4. Martin Luther King, Jr., National Memorial, Washington, D.C.

Technically, they are not wildflowers: The Japanese government sent thousands of cherry trees to the United States in the early 1900s as a gift of friendship, and D.C. natives and tourists alike have flocked to the city’s Tidal Basin to celebrate the trees’ prolific, ethereal blossoms for decades. Visitors can enjoy this distinctive annual spectacle in late March and early April as the trees turn the banks of the Potomac and the pathways around the National Mall a delicate pink. Nowhere is the vision quite as meaningful as it is at the Martin Luther King, Jr., National Memorial, where the trees are often (though not always) in full bloom during the anniversary of King’s death on April 4, 1968. The memorial designers planted an additional 182 cherry trees as part of the four-acre site, with the significance of this peak blossom time in mind.

5. Mount Rainier National Park, Washington

Mount Rainier receives so much snowfall during the winter, its wet valleys—fertilized by centuries of ash from this once-active volcano—burst with thousands upon thousands of blossoms during the magnificent late spring and summer seasons. A settler gave the Paradise region of the park its name in the late 1800s after seeing the blanket of flowers along the mountain’s southern slope. There are almost too many kinds to name—asters, columbine, lilies, lupine, paintbrush, phlox, and much more. The display is particularly impressive in the subalpine regions of the park, where the flowers work overtime between mid-July and mid-August to reproduce in the few short weeks before the snows return to the mountain.

6. Big Bend National Park, Texas

Texans take their bluebonnets very seriously. State legislators made this foot-tall lupine the Texas state flower in 1901—then engaged in a simmering 70-year debate over which species should take the official honor. Ultimately, they couldn’t decide, and now five different types of bluebonnet all represent the Lone Star State and can be found blanketing roadsides and cattle pastures in March and April. After a wet winter season, Big Bend offers profusions of this beloved flower in lower elevations of the park; in drier years, sparse blooms dot the vast landscape in striking contrast with the park’s mountains and canyons. Visitors can also see many other flowering plants in bloom throughout the season, including cacti, yucca, ocotillo, and Texas mountain laurel.
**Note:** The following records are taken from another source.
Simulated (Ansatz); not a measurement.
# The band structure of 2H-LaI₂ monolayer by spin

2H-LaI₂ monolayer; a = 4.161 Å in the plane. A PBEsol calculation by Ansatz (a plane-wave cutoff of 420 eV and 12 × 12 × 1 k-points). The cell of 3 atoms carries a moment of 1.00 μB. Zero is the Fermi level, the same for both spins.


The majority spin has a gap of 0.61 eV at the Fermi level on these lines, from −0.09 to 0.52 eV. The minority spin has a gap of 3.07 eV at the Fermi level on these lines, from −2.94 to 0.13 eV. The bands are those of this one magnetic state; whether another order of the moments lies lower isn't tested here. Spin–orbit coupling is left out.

7. Everglades National Park and Big Cypress National Preserve, Florida

The swampy terrain of South Florida comes alive in the hot, sticky months of late spring and early summer with sawgrass, pond-apple blossoms, pickerel weed, goldenrod, and stands of fluffy, pink muhly grass. One notable flower sets the Everglades region apart, however—its orchids. Everglades National Park has more orchid varieties than any other park in the continental United States—though getting to see them involves patience, attention, a bit of luck, and a lot of bug spray. Try hiking the park’s short, accessible Anhinga Trail to see a variety of native plants, including the potential for orchids. Also try the Kirby Storter Roadside Park at nearby Big Cypress National Preserve, a one-mile boardwalk with numerous exotic blooms. If you’re up for more extensive exploring and have a lot of luck on your side, you might even get a glimpse of the preserve’s rare, celebrated ghost orchid.

8. Gates of the Arctic National Park and Preserve, Alaska

Summer is brief but relentlessly sunny in the Arctic Circle, and the near-constant daylight in July and August coaxes a spectacle of color from the depths of the tundra. There are no roads or trails in this 8.5-million-acre wilderness, but those willing to plan ahead and forge their own paths (or hire guides to help) can experience a bounty of truly wild flowers, including striking blue Arctic forget-me-nots, bright yellow bursts of arnica, tufts of cotton grass, and much more. One of Alaska’s best-known wildflowers is the pervasive three- to four-foot-tall fuchsia fireweed, a late-season plant that easily colonizes disturbed ground and will cover large meadows and fields in a wash of shocking color.

9. Rocky Mountain National Park, Colorado

Rocky Mountain is one of the highest-elevation parks in the country, and up in this rare air, three major ecosystems—the montane, subalpine, and alpine regions of the park—each offer their own flowers. Blooms start as early as April in the lower elevations and reach their peak around mid-July in the alpine regions. A trip along the park’s 48-mile Trail Ridge Road offers an excellent cross-section of the park’s flowers, and during the height of summer, daily ranger-led hikes from the Alpine Visitor Center highlight the wide variety of blooms that have adapted to life above 11,000 feet. Plants that bloom—albeit briefly—at this altitude include alpine sunflowers (shown here), primrose, mountain dryad, snow buttercups, fairy primrose, and Arctic gentian.